Zero downtime MySQL master/slave replication with Percona
I was recently approached by a provider of analytical and real-time fraud management solutions for the telecommunication industry after the fire in the data centre wiped out their database cluster. The incident left the analytical side of the business inoperable for days but luckily the master node survived.
At this point, I was presented with a challenge to re-establish a Master -> Slave setup without taking the master node offline.
The problem
To understand why this is a challenge, we need to look at how MySQL handles its replication on a high level.
At the gist of it, there is a binary log a special log file to which the Master node writes to through a dump thread and contains information on all data modifications made to a database instance.
When the slave node connects to the master node it will open two connections:
IO Thread — a process that receives a binary log sent by the master which is then copied over to a local log file called a relay log.

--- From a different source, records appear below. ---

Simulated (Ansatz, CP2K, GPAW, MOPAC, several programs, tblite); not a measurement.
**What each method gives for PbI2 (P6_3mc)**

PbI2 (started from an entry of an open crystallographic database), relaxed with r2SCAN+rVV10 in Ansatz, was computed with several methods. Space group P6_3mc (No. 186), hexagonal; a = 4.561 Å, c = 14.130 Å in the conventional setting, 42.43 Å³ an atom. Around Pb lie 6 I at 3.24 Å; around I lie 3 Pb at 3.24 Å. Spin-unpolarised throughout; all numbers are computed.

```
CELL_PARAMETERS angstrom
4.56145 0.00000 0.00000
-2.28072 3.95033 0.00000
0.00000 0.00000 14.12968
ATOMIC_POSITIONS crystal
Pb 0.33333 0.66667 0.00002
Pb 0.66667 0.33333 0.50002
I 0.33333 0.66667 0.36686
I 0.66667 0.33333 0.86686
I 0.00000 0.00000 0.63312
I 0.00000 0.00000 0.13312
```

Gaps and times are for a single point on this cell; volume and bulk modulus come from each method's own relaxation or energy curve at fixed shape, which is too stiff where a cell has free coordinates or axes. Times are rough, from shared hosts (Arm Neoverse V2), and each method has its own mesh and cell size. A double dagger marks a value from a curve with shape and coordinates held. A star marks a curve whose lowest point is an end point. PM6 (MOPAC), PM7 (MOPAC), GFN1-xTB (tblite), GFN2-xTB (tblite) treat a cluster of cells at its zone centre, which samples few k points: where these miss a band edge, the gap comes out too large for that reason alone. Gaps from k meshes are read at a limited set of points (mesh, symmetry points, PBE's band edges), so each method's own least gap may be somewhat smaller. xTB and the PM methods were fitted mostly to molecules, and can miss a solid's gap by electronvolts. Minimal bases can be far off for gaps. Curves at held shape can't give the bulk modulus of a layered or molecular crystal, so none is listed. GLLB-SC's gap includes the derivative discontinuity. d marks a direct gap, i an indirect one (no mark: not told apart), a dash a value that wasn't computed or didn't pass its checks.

SQL Thread — a process that continuously reads the relay log and applies the changes to the slave node.
At the beginning of replication, the slave needs to be told from what binary log position it should start replicating the events from. This point is called a master log position and serves as coordinates at which the slave I/O thread should begin reading from the next time the thread starts.
Each change to the database also changes the master log position and since we can’t reliably extract the log position we cannot proceed with the slave setup. If you are coming from the enterprise-grade relational databases like Oracle or SQL server, etc. you are probably used to a hot backup.
A hot backup, also known as dynamic backup is a backup performed on a server while the database is actively running and accessible to users and is a standard way of doing most backups on enterprise-grade solutions.
The solution
Percona XtraBackup was a perfect candidate for the job. It provides an enterprise type backup feature to a non-enterprise RDS.
The Percona XtraBackup performs online non-blocking, tightly compressed, highly secure full backups on transactional systems so that applications remain fully available during planned maintenance windows.
The process
Setting up a slave for replication with Percona XtraBackup is a very straightforward procedure.
For the sake of simplicity, I will summarize the steps it took us to create a hot backup and properly re-establish replication on the slave.
Step #1 — Preparing data
At first we need to create a backup on the master node. We do so by executing the following command into a shell:
$ xtrabackup --backup --user={USERNAME} --password={PASSWORD} --target-dir={PATH_TO_BACKUP}
This will create a copy of your MySQL data directory to the directory we specified in the --target-dir
option. XtraBackup knows where the current MySQL data directory is by reading the my.cnf
. If your configuration file is located in non-standard location you may pass the proper location through --defaults-file=/path/to/my.cnf
.
Once the process finishes with the xtrabackup: completed OK! we need to prepare the data for the snapshot to be consistent. We achieve this by executing the following command:
$ xtrabackup --user={USERNAME} --password={PASSWORD} --prepare --target-dir={PATH_TO_BACKUP}
The process will apply transaction logs to the data files which are now ready to be consumed by the MySQL server.
Data preparation step ( — prepare) does not need to be executed on a master host you can run it on a slave as well.
Step #2 — Moving data to the slave
Now that we have our backup files let’s copy them to the slave.
$ rsync -avp --progress /path/to/backup {SLAVE_HOST}:/tmp/backup
Once the data is copied to the slave we need to move it to a proper data directory. Before doing so it is advised to backup the current data directory.
$ mv /var/lib/mysql /var/lib/mysql-bak
Now, let us move the copied back up to the MySQL data directory. You can do this by manually moving the files or if you have Percona XtraBackup installed on the server you may execute the following command:
$ xtrabackup --move-back --target-dir={PATH_TO_BACKUP}
If you are moving data to a different directory than the system default, make sure you set MySQL as a directory owner.
$ chown mysql:mysql /path/to/new/dir
Step #3 — Getting binary log file name and master position
To retrieve a binary log file name and position open the file xtrabackup_binlog_info
which is present in the backup directory.
$ cat /var/lib/mysql/xtrabackup_binlog_info// Output
master-bin.000001 481
In this post, I will not cover the additional setup of replication as I primarily wanted to focus on the solution to the problem. If you wish to learn the basic setup of replication you can follow the guide at DigitalOcean.
I would like to finish this post with quote “Data is the new gold.” as such we could argue that the core of the modern business is not the product but rather the data it can gather, and keeping it safe should be everyone’s top priority.